In selling IRV, all this was, of course, not mentioned. It's not clear that anyone even understood or expected it. The ballot proposition in San Francisco that started up RCV there was deceptively sold. Di they know it was deceptive? I think it is likely that some knew. San Francisco had election code that required that the winner receive a majority of ballots cast in the election, or there would be a runoff. "Instant runoff voting," I'm sure, looked very attractive. Have the runoff without holding a separate poll! The voter information pamphlet explicitly said that the winner would still be required to gain a majority of votes. But the actual proposition struck the majority requirement from the code. If they had implemented preferential voting without striking the requirement, then the claim would have been true.

Why did they strike it? Someone had to understand that IRV, with plurality winners, was violating the old provision. Otherwise they would just have left it in place.

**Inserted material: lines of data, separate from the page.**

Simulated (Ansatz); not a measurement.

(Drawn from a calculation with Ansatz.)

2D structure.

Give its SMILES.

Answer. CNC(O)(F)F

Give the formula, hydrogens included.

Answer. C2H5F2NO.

Now, some IRV supporters have seen this argument, and their response has been, "But they wanted to get rid of the expensive runoffs." Sure. Who wouldn't? But they *also* wanted majority winners, and the "majority of last round votes" that IRV reports is *not* a majority winner by any traditional definition. They had to get rid of that legal provision, which meant that they were getting rid of the majority requirement, not continuing to "require" it, as the voter information pamplet claimed. If they wanted to avoid the expense, they could have obtained the *same* election results as IRV, almost certainly, by just dropping the requirement. Or, better, they could have implemented Approval or, probably even better in terms of allowing first preferences to be expressed, Bucklin. No big expense. More likely to find a majority. And then, in the situations where a majority is not found, *you hold a runoff*.

The characteristics of top-two runoff, or of other methods used with majority-failure such as Bucklin or Range or Approval, have not been much studied. (With Range, approval cutoff is needed; ballot instructions could state that any vote of 50% or higher would be considered approval for this purpose. Approval or Bucklin, of course, explicitly approve.) What I've realized is that the runoff is a test of preference strength. If the voters have a strong preference for one of the choices over the other, they will preferentially turn out to vote, compared to those with a weak preference. This would, then, improve the average voter satisfaction with the result. It's a Range-like result, and could explain the popularity of top-two runoff. If this is true, then IRV is definitely a step backwards, and when it is actually being used (i.e., when runoff rounds are counted), it is producing worse results about a third of the time.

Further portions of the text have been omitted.